One major motivation for many voters’ repeated choice of the LDP despite its less than popular policies could be its valence. Some researchers have found preliminary evidence that the valence appeal of the LDP relative to its rivals has kept it in power (e.g., Kuriwaki et al., 2025). However, as with many other analyses that incorporate valence, research on LDP dominance tends to focus on a single dimension of valence such as candidates making personal appeals (Adams et al., 2016), how qualified candidates are (Hamzawi, 2022), and the general appeal of the party label over party policies (Horiuchi et al., 2018). Voters clearly prefer the LDP over the other options, and the evidence indicates the reasons for that preference are valence-based. While some research like Kuriwaki et al. (2025) deconstructs valence in a more meaningful way, robust analysis of valence measures is severely lacking. We attempt to expand on the growing evidence of the significance of valence by continuing to dial into which aspects of valence matter. The floating nature of Japan’s voters, the numerous party options, and the lopsided distribution of valence between those options give us the necessary variation to see not only how much policy motivates party choice relative to valence, but also what specific types of valence attributes matter most.

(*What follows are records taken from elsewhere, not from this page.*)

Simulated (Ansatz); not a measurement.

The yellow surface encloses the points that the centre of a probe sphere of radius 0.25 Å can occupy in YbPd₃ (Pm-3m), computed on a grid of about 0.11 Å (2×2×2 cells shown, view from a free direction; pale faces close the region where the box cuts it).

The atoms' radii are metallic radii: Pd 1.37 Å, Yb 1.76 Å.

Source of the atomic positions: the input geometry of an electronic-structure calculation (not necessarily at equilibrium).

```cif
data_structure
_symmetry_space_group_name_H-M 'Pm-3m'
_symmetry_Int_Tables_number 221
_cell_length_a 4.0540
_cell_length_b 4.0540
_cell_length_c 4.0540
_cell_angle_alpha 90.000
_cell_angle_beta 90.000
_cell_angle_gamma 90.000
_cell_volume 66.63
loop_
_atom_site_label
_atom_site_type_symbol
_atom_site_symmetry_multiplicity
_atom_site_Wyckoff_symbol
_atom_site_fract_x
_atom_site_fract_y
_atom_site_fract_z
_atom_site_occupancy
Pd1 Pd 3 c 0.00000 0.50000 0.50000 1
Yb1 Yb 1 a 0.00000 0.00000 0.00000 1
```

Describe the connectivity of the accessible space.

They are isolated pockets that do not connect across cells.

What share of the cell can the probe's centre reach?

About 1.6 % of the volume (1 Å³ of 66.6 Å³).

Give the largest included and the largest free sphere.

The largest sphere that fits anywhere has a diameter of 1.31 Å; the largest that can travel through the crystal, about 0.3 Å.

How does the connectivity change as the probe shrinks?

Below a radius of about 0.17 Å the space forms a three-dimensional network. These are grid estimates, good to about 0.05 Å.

Policy, valence, and expectations of voter preferences
Following the expectations of previous research on policy and valence, we can expect a few things from a conjoint experiment of voter preferences. First, as previously mentioned, voters should, ceteris paribus, prefer the party with the higher valence. Though valence attributes can take a variety of forms (competence, credibility, charisma, etc.), given two identical parties differentiated only by a single valence attribute, voters should prefer the party with higher valence every time:
The logic underpinning the relationship between valence and voter choice is sound, but there remains the issue of voter perception of valence. Where one voter sees evidence of party competence, another might see incompetence. While we cannot completely avoid the influence of differing voter perceptions of valence, our conjoint survey uses multiple measures of valence in an effort to assess how responsive voters are to different valence attributes and how intensively they value those attributes. Between multiple valence measures and the survey format presenting these measures in a more objective fashion, we expect the general relationship to hold: higher valence should correspond with a higher preference from voters.
On the policy side of the equation, research on policy preferences and voter choice shows that voters generally prefer parties that are closer to them on policy (Adams et al., 2011; Seeberg et al., 2017). Thus, voters in Japan should follow suit and choose parties that are more closely positioned to their own preferences:
As with valence, the conjoint experiment assesses voter policy preferences and party policy positions through multiple measures. We use several salient issues during the 2022 election with the expectation that the greater the matchup between voter policy preferences and party positioning, the more likely that voter chooses that party.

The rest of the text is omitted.